Have you got a car loan, and paying all of that interest to the bank or lender has become a hard pill to swallow? Maybe you have come into a little extra money, and you’re considering paying off your car early? Is this a good idea? Paying off your car early makes sense in most situations…but there are a couple of exceptions.
How Much Could Pre-Payment Save You?
First, let’s look at the benefits. The biggest reason to pay your car off early is to save money on the total interest paid, so let’s have a look at how much you can save in terms of an actual dollar amount. Assuming an original loan for $15,000 at 10% APR and a loan term of five years, you would pay a total of $4,122.34 in interest over the life of the loan. Pay the loan off one year early and you will save $861.28 in interest.
Adding an Additional Payment Each Year
If you are just starting a new loan and want to shave some time off of the repayment period, but do not think you will have the cash to pay a huge chunk of the principal at one time, try adding a bit to your monthly payment. In the above scenario, your monthly payment would be $318.71. If you divide that by 12, you get $26.56. By adding that to your payment each month you make an additional full payment each year, shaving five months off your repayment period and saving yourself $421.87 in total interest.
Exception 1: Is This Your First Car Loan?
Now, for an instance where paying your car loan off early does not help you. If you are paying on your first car loan, or at least the first car loan as you try to rebuild your credit, you must make 18 on time payments on that loan or you will not see a significant boost to your credit score. That claim is based on information provided by FICO about their auto-enhanced credit score. After making that eighteenth payment, then you can pay your loan off whenever possible.
Exception 2: Do You Have Prepayment Penalties?
There are three types of “prepayment penalties” that can quickly suck the benefits out of an early car loan payoff.

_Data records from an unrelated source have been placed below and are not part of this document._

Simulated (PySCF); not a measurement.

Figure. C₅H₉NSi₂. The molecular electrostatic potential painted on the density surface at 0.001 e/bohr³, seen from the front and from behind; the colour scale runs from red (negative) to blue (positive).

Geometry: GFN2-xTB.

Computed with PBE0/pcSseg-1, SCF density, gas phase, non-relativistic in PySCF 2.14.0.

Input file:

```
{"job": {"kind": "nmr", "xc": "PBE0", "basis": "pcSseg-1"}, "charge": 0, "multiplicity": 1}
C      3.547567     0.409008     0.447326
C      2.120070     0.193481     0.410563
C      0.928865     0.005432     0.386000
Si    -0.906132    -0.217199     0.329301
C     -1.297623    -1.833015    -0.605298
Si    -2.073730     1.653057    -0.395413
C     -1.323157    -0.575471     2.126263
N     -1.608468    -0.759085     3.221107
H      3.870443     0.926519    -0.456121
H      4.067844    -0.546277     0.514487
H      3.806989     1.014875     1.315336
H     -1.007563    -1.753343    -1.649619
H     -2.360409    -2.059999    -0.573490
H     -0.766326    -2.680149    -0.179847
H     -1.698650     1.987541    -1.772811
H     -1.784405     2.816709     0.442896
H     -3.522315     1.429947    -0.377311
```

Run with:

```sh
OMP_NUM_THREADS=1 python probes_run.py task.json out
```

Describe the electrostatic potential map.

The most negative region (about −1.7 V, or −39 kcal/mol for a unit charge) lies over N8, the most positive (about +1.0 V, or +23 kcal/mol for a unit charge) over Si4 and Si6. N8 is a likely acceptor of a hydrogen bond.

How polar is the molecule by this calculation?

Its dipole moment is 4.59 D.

- Basic Prepayment Penalty: in this case, the lender stipulates in the loan agreement that a certain percentage of the remaining balance is charged in the event of an early payoff. This is legal in most states–36 of them, at last count–and borrowers will have dig up their agreement, determine the percentage of the penalty, then compare with this with the numbers from an online calculator to determine if they will save any money by paying off their car early. In some cases, the total interest saved will not amount to the cost of the penalty.
- Rule of 78s: this is a sneakier tactic wherein the early payments on your loan go toward paying down your interest, not your principal. In this way, by the time you want to pay off your car early, you may find that you have already paid much of the total interest, so you won’t save much by paying off the rest of it early. This is illegal on loans longer than 61 months, but most states do allow it on loans of 60 months or less.
- Pre-Computed Auto Loans: in this case, your contract stipulates that you must pay not only the principal loan amount, but all of the interest as well. Even if you pay off the loan early, all of the interest will be owed to the lender, so you won’t save yourself a dime.
There is great article on The Dollar Stretcher about such penalties, but suffice it to say, it is important to ensure that such provisions are NOT in your auto loan agreement before you ever sign it, and before you decide to sink a load of cash into your vehicle. Fortunately, most of these penalties, while currently legal, are not all that common, and that means paying off your car early is usually a good idea if you have the funds to do it.